Now we get back to the “but.” What the author really wants to say is that the proponents of red wine have yet to determine what biochemical mechanism, if any, explains this difference. So, the author concludes, their evidence is inconclusive.

Okay, that’s a very simple argument. One premise, one conclusion. Why is the OP’s evidence inconclusive? Because OP have not determined a biochemical mechanism.

Well, we’ve seen this kind of NA question before. We need a P to C bridge. We need to connect the idea in the premise to the idea in the conclusion.

And that’s what Correct Answer Choice (D) does. (D) says that evidence regarding the health benefits of foods or drinks must be corroborated by accurate accounts of the mechanisms involved in order to be conclusive. Great, just what we needed. For evidence to be conclusive, there must be an accurate account of the mechanisms involved. The premise fails the necessary condition (OP gave no account at all of the mechanism). Therefore, contrapose and we can conclude that OP’s evidence is not conclusive.

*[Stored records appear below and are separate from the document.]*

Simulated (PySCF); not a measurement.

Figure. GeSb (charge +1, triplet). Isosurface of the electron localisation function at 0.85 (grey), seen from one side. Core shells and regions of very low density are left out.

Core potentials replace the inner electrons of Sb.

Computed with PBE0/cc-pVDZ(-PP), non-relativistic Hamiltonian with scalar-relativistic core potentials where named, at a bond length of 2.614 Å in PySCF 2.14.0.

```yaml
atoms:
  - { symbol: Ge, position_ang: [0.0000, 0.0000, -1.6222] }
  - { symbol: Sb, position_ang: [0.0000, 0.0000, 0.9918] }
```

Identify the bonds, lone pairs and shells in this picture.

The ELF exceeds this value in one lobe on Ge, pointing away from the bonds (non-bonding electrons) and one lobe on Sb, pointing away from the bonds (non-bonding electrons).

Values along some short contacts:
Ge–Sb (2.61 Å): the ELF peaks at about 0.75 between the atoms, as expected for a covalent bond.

This is a classic NA question where the correct answer builds a P to C bridge. If this were a PSA question or SA question, (D) would still be the correct answer. That’s not always the case, but sometimes the correct answer in an NA question overlaps with the correct answer in a PSA or SA question.

Answer Choice (A) says if a substance has health benefits when consumed in moderation, then physicians should advocate moderate consumption even if excess consumption is harmful. The argument is not about what physicians should or shouldn't advocate. We’re not talking about what physicians ought to do. We're talking about whether there is enough evidence that red wine consumption is beneficial.

Answer Choice (C) suffers from the same issue. Physicians should not make any recommendations regarding something… We don't care.

The author is not writing an op-ed telling people to drink more or less red wine. Rather, the author is making an argument about whether the people who are claiming that red wine is the most beneficial of alcohols for heart health benefits (OP) have a good argument. And she's saying that they don't.

If (C) isn’t necessary, does it connect at all to the argument? If we take our author's conclusion to be true, that is, evidence is inconclusive about whether red wine is healthy, and if we take (C) to be true, then we can infer that physicians shouldn't make any recommendations.

Answer Choice (B) says assertions regarding the health benefits of foods or drinks should be supported by persuasive statistical evidence. Not necessary. The argument isn’t concerned about statistical evidence. The author already conceded that there is some statistical evidence in support of OPA.

If (B) is negated, the author’s argument still stands as long as (D) is true.

Answer Choice (E) says one should try to find a causal mechanism for the health benefits of red wine only if the health benefits have been conclusively demonstrated. This a mishmash of the words and concepts that we might expect to find in the correct answer choice. The argument just assumes that if you don't have a causal mechanism, then you don't have conclusive evidence. That's it. (E) is trying to mimic those concepts and relationships. (E) is saying if health benefits haven’t been conclusively demonstrated, then you shouldn’t try to find a causal mechanism for those as-of-yet-undemonstrated health benefits. I get the feeling that (E) is worried about wasting time and that’s why (E) is admonishing against prematurely rushing to find a causal mechanism. (E) is saying first make sure that the health benefits have been conclusively demonstrated.